Legal Bibliography is a book by John Gage Marvin, and was hist best-known work. It is a bibliography of law. It was the first publication of its kind to originate from the United States of America.[1] Marvin was then a librarian at Harvard University and would later serve as the first California State Superintendent of Public Instruction.
This work was preceded by an 1843 edition of a work on international law by Sir James Mackintosh, with reading list, and an 1846 Catalogue of the Harvard Law Library including recent accessions. The Bibliography is in alphabetical by author, with a topical index, and includes evaluative comments on the works, drawing on numerous sources. Despite the impression given by its short title, the Bibliography was an attempt to integrate other legal works into the Anglo-American tradition.[2]
In 1857, the Upper Canada Law Journal and Lower Courts Gazette said "Mr. Marvin's, Legal Bibliography, is by far the completest work of its kind we have had".[3]
Harvard University Library Notes said that this book was, "for many years" after its first publication, "the best American work of its kind".[4]
In the Proceedings of the First Annual Meeting of the Virginia State Bar Association, this book was described as "good in its day, but now more than 40 years old".[5]

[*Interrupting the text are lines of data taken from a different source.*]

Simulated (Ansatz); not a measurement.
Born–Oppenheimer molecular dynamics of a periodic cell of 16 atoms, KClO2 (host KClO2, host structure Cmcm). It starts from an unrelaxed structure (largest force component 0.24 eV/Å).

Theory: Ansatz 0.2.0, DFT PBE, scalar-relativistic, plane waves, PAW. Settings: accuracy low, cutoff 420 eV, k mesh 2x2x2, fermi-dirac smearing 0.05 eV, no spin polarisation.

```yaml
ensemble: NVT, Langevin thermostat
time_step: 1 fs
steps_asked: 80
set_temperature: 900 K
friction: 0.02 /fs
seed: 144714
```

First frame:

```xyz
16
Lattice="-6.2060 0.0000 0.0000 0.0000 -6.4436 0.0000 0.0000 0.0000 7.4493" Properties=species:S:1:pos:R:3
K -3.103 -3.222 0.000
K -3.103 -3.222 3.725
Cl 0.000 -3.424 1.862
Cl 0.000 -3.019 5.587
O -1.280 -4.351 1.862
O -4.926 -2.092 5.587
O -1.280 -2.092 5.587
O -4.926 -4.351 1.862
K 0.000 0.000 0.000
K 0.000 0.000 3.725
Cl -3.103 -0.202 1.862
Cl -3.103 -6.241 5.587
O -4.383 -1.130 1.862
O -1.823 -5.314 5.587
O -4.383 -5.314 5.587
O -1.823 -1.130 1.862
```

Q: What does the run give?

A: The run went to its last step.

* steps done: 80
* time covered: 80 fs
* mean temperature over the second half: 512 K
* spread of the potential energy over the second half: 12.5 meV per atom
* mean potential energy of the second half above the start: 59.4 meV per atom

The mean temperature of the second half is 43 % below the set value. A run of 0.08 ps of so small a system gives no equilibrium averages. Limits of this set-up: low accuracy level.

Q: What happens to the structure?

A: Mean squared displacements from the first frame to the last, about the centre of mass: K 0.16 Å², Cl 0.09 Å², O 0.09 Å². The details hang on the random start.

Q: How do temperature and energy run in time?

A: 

In 1914, Percy Winfield said that this book was a "valuable" guide "to the materials of English law",[6] that it appeared to be little known in England, that the critical notes were appended to certain classics and reporters and were necessarily brief, especially in relation to the Year Books, that the book was an index of authors rather than topics, and that a new edition was needed.[7]
In 1988, Bookman's Yearbook said that the fact that this book was still in use indicated "the sorry state" that legal bibliography was in, the book being "like a third class Lowndes or Brunet".[8]